Being involved in coreboot and seeing a process work so well is such a high contrast to how things are working here, where we have yet to have any real agreed to policy other than “me and brady make judgement calls”.

if/when a review process is put in place, I will be very interested. especially if i can get it outsorted, so i can subscribe just to the review list, and drop these forums. The current non-review process has me currently not filing bugs (with patches), because its just not worth the fight. Creating a patch to fix my problem is 30 seconds. posting it to a list? another 30 seconds. Logging into sourceforge, posting to a tracker, posting to the forum, then bugging everyone about it later… This has frustrated me to the point of just not bothering.
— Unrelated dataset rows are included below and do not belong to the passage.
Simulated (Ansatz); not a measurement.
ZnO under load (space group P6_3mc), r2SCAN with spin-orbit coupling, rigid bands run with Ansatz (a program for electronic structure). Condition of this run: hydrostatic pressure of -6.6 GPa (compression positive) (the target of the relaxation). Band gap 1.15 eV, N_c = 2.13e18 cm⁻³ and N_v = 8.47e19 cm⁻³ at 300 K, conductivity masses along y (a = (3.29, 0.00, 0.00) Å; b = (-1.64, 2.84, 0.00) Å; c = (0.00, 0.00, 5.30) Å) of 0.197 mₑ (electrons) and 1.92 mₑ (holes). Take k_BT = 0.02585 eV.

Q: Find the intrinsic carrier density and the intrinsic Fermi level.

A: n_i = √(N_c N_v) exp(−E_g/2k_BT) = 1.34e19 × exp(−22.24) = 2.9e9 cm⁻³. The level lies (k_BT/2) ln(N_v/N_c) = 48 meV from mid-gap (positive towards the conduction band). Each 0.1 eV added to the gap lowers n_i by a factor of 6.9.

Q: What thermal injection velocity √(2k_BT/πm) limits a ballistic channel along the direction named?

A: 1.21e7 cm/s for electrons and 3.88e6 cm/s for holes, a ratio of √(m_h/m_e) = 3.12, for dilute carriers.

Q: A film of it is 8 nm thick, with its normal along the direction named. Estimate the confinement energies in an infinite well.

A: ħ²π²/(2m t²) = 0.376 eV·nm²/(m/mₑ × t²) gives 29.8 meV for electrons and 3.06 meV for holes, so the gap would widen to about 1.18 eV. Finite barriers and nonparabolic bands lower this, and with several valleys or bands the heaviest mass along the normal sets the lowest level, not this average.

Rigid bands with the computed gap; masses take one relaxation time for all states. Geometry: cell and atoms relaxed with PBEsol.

I hope this has made my request and position(s) (and probably opinions that shouldn’t be aired) clear.

Justin Doiel

sunsetsystems wrote on Wednesday, June 09, 2010:

Code reviews are usually a pain for me, and I’m very open to adopting tools and ideas that will make it easier and faster for everyone concerned.  Why don’t you start a new thread that goes into some detail with your suggestions for that.  Thanks….

Rod
www.sunsetsystems.com

bradymiller wrote on Saturday, June 12, 2010:

hey,

My thoughts on the matter and what we have been doing. The tracker code submissions have been for developers whom do not have commit access or developers (with commit access) whom want their code reviewed (to ensure technically sounds or ensure reasonable to add to the codebase etc.). We have not been getting all code and bugs reviewed. This gives developers with commit access independence, so for quick bug fixes or things they feel comfortable commiting they can do, or if feel need a review, then review. If it’s big, then should at least create a forum entry to discuss the plan before coding anyways. This judgement requires common sense, and is one of the bigger requirements for commit access( ie. demonstrate good common sense and some technical proficiency). 48 hours is actually a really long time; enough time for a developer to move on to something else and never commit the code, which then becomes uncommitable due to merge issues after awhile. Plus it’s very easy to review new code coming through github, and we are always amenable to reversing code if need be.  The push for new features and code is all in the context of fulfilling the meaningful use and security requirements needed to keep this project feasible in the future.  Also, we also only expect code submissions to follow the current codebase guidelines, and do not expect developers to improve the current codebase. This expectation will only frustrate new developers as a simple project balloons into craziness (for a recent example of this, see below thread):
https://sourceforge.net/projects/openemr/forums/forum/202506/topic/3725023

-brady

stephen-smith wrote on Sunday, June 13, 2010:

Input sanitization is important;  each time we don’t do it, it’s another possible SQL injection.  I don’t think it is appropriate to let code that doesn’t do sufficient input sanitization into the tree.  If a line in your unified diff starts with “+” (so, new or changed), it should do input sanitization.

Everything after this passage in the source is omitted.